A Biden Problem Foot in Mouth - ABC News
So, are you suggesting he isn't speaking of Obama, when he says African American? And since you seem to think this is so innocuous, I am sure you have video or audio, of his calling white candidates through the years as clean and articulate, right? And your making a statement about gaffe news does '-t in anyway lessen his words. Above also find an abc article about this 'gaffe'.
Donna Brasile "When I HEARD his comments, I thought Joe Biden was referring to about a bygone era. " "Years ago when white folks referred to black people with an education, they often used words like 'articulate'. To suggest they were different, acceptable."
Are you going to continue to deny what he meant?
Biden s description of Obama draws scrutiny - CNN.com
Come on, Pogo, please.
Dude, how can you POSSIBLY not know that was what Joe Biden said about Barack Obama? Do you live under a large rock and only emerge to post here before going back underground?
Already covered. Try actually
reading the thread...
Again, I'm already well familiar with the quote. I also know the context -- which is carefully avoided around here -- that he's talking about the field of Presidential candidates specifically. Even your video above says that.
What I'm asking is for anyone to point out where the racism in the words is. And that can't be done, ergo the claim is bullshit.
And I'm sorry, somebody calling itself "Gaffe News" and making a YouTube video doesn't make a bullshit point into a real one. It's either real, or it ain't. This one is the latter.
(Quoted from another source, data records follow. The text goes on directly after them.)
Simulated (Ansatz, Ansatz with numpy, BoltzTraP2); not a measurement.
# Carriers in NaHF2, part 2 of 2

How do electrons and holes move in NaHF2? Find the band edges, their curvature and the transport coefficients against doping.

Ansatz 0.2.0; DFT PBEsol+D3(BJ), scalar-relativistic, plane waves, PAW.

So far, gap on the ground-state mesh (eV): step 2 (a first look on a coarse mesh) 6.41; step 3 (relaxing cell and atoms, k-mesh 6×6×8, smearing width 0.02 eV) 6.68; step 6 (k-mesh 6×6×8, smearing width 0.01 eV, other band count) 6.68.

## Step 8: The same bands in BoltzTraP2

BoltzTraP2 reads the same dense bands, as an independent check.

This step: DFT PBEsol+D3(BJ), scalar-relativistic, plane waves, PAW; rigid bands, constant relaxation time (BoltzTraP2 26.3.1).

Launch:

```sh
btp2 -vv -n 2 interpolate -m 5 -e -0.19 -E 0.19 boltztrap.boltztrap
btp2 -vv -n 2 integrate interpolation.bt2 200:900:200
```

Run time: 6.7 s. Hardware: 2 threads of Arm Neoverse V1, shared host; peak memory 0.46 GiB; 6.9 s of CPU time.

I'm not arrogant enough to sit on the internet and pontificate about "what he meant" but I have never denied what the words
mean. Quite the contrary. Again, he's speaking about the field at the time of candidates in terms of their saleability -- their image. Nor does he at any point say, indicate or imply that "black people are not clean" -- and if he had said or meant that, the statement would have
contradicted itself. Think about it.
Joe Biden's speech is raw, abjectly colloquial and unpretentious. "Working class" if you will. It's evident right in that quote -- "that's storybook, man". He speaks like a baseball announcer. The pretentious part is the rest of y'all trying to foist different values on the speech style than it had when the speaker put it out.
George W. Bush does the same thing. It's a casual colloquial style. Stop trying to pretend it's something else.